Apr 19, 2010

Spring is here!

Once again I come to you with my apologies for being so late. And, once again, I promise to tell you all the details of fabulous French adventure. I like the format I used in my last post; it made it easy for me to organise myself. So, who's ready for story time?

Chapitre 1: Les Vacances de Fevrier (II)

So in my last post I mentioned that I had played sports in the snow with my host brothers during the first week of the break. But what about that ever so mysterious 2nd week? What happened then? Read on to find out!

That Friday (February 19, I do believe) my host family and I headed back to the chalet, picking up a family friend at the gare (train station) as we went. When we got to the chalet we were greeted by another family already there (This was, of course, expected. It wasn't like some random creepy people who had decided to camp out in our chalet. Just FYI).

The next day I stayed at the chalet with the 2 kids in that family and played games (one my age, one a little younger) while everyone else went and did their own thing.

Sunday I got the chance to try something new: snowshoeing! Much like hiking, just on snow fields, it was quite simple. We ended up doing the same trail I did when we went hiking in October! There were several risky moments when we had to cross over avalanche trails, and at one point my host mom slipped and fell down one of the ravines! She didn't slide too far, luckily, and after much worrying she got safely up to the trail. After that we decided to turn back, and we headed to a nice little spot to eat lunch. Meanwhile we were all amused by the boy in the other family who entertained us by doing "the penguin" down each hill (sliding down on his stomach). In fact, it was so amusing that everyone decided to try, even the parents. Although, when my host mom went down she lost a snow shoe. It was then ,while we all laughed as she made her way over the field with one foot that stayed on top of the snow and one foot that sunk in just to her knees, that I realised exactly how practical snowshoes are!

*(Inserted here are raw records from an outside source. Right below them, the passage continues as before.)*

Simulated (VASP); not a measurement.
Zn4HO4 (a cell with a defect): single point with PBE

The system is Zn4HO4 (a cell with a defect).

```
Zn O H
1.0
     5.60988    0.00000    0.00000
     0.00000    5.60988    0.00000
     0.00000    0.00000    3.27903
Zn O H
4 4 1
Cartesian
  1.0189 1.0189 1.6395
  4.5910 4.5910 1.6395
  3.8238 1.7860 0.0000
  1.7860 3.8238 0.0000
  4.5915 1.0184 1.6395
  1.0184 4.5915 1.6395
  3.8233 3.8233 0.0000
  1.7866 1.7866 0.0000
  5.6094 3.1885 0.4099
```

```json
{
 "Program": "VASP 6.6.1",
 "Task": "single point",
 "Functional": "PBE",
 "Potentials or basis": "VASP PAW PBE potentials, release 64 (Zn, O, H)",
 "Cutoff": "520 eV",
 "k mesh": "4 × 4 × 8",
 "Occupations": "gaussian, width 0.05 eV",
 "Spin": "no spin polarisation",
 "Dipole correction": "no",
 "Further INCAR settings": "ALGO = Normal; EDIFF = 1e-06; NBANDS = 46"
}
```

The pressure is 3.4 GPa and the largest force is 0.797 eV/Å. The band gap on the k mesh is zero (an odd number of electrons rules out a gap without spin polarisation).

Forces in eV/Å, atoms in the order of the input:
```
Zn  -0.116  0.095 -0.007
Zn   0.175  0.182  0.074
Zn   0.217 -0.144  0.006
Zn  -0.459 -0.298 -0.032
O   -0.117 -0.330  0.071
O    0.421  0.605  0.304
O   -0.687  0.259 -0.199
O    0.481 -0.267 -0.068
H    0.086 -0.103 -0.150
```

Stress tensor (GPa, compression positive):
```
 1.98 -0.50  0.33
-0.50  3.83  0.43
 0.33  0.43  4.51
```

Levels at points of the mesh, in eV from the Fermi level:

The lendemain I stayed at the chalet once again, this time with Antoine and the 2 other kids, instead of going snowshoeing with the adults. We went sledding down the big hill in the back yard, built 2 snow ramps, had a snowball fight, watched movies, and played games before everyone else came back. Then, that night, there was fondue dinner (yum!).

The next day the 2nd family left, and that night some other friends and the grandparents came over for a duck dinner. There were 2 other teens that came, and together we all hung out in the loft of the chalet.

Wednesday our company changed again as my host dad, the girl we picked up at the train station , and her mom left. But, in their place, one of my host cousins came to spend the rest of the sejour with us. That night, after playing some games and watching a movie, those of us left at the chalet (myself, Laurie (the cousin), my host mom, and Christophe)went to the pattinoire to see a skating show where the ice skaters gave us a glimpse of the winter Olympics (with little sketches of skiing, bobsledding, etc).

Thursday dawned bright and sunny, and my host mom proposed a half day of skiing. So, the four of us headed off for the slopes. At the beginning we all went off together, but after a little bit we ran into some friends and Christophe left to do things more on his level. But I was quite happy with my blues and greens, and this time it passed with less drama than the last time! The weather turned ugly, though, and sometimes there was such a cloud around the slope that I couldn't see more than a few meters ahead of me! Around 5:30 or so we called it quits and went to pick up Christophe, who had left with the family friends. We ended up staying at their chalet for a while before returning to our chalet, playing a game, watching a movie, and going to bed.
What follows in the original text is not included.